Why Private Market Dealmakers Are Pivoting To Credibility

May 14, 2026 | Conferences & Events, Company News

At last month’s ACG DealMAX conference in Las Vegas, we heard a somewhat surprising but perhaps fair question more than once. “Why is a PR firm here?”

DealMAX is one of the largest annual gatherings in the middle-market deal ecosystem. While there are panels and parties to attend and piles of business cards to bring home, the driving force of the event is always the private equity version of speed dating. This year it consisted of more than 21,000 face-to-face meetings, in which getting deals done is first, second, and third on the agenda. Private equity sponsors, lenders, investment bankers, family offices, and founder-led businesses were all talking about deal flow, debt markets, valuation gaps and whether anyone could guess what the Fed was going to do next. That said, there was little pretense regarding why everyone was there. 

So yes, to a casual observer, PR professionals might seem a little out of place. But attendees only needed to listen to the many panel discussions regarding delayed exits, fundraising pressures, cautious lenders and seven-year holds, to understand why folks like us choose to attend. In today’s challenging marketplace, communications is a key part of the value creation playbook.

Communications in the private market ecosystem

During the easy-money era, firms could rely on abundant capital and leverage, and multiple expansion, to drive returns. A well-performing company with access to financing could usually find a buyer. The math did a lot of the heavy lifting. That is certainly not the case today.

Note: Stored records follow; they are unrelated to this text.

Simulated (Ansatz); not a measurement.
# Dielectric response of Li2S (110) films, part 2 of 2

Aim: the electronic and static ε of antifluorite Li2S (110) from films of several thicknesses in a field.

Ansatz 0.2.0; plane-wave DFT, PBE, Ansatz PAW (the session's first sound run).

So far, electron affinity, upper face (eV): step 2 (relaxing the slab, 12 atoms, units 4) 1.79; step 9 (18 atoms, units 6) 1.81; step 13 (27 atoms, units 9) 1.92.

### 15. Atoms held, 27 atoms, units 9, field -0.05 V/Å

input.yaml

Everyone is trying to figure out how to stand out in a market where access to capital alone is no longer a differentiator.  When every private equity firm says it is “operationally focused,” every lender claims to be “relationship-driven,” and every portfolio company says it is “well positioned for growth,” those words stop meaning as much.

An interesting undercurrent throughout the conference was how often conversations have drifted away from financial engineering and toward credibility, positioning and trust. Buyers are scrutinizing “adjusted EBITDA” more carefully than they did a few years ago. Multiple speakers acknowledged the market has become less willing to underwrite hypothetical growth and more focused on durable performance, real cash flow and management quality. Narrative matters, but it has to be believable and supportable.

That shift changes how and when firms should be thinking about communications. Fundraising is an obvious example. While more firms are competing for capital, LPs are becoming increasingly selective. In this environment, visibility and thought leadership are no longer “nice to have” marketing exercises. Firms want, and need, to demonstrate expertise in verticals, such as healthcare, industrials, private credit or consumer. They need to show they understand the market, are well-connected in their focus verticals, and not just participate in it. That is part of the reason many private market firms are investing more heavily in executive visibility, media strategy and content.

The same dynamic is happening in deal sourcing, as founder-owned businesses are increasingly seeking more than capital. They want guidance, operational support and confidence that the buyer sitting across the table understands their industry, culture and long-term goals. At DealMAX, several panelists discussed how founders are paying closer attention to reputation and alignment during sale processes, especially in the lower middle market. As much as ever, market perception influences who gets invited into the room and what results from that conversation.

Another theme from the conference was that operational value creation is more important in a market where leverage and multiple expansion are less reliable. Speakers talked about the imperatives of technology implementation, customer acquisition, employee retention and operational efficiency, all of which should be demonstrated and communicated regularly. 

Whether a firm is integrating acquisitions, repositioning a company, entering a new market or trying to retain talent during a five-to-seven-year hold, messaging is critically important. Employees need clarity. Customers need reassurance. Buyers need confidence. Lenders need transparency.

Building credibility

As with most of the DealMax panel discussions, this blog wouldn’t be complete without a discussion of AI. There was no shortage of conversations about disruption, automation and productivity as investors try to determine which companies have a cogent plan to harness the power of AI and which companies are simply sprinkling “AI-enabled” into every pitch deck. The difference between the two is credibility, which is built over time through consistent positioning, thoughtful leadership, strong messaging and market visibility.

PR professionals like us belong at DealMAX because reputation, trust and differentiation are increasingly important in a slower, more competitive and more selective private markets environment. The firms that communicate clearly are often the firms perceived to be more credible. The firms that look more credible are often the firms that get the meetings, attract capital, and get deals done. They are also those that foster confidence during periods of uncertainty.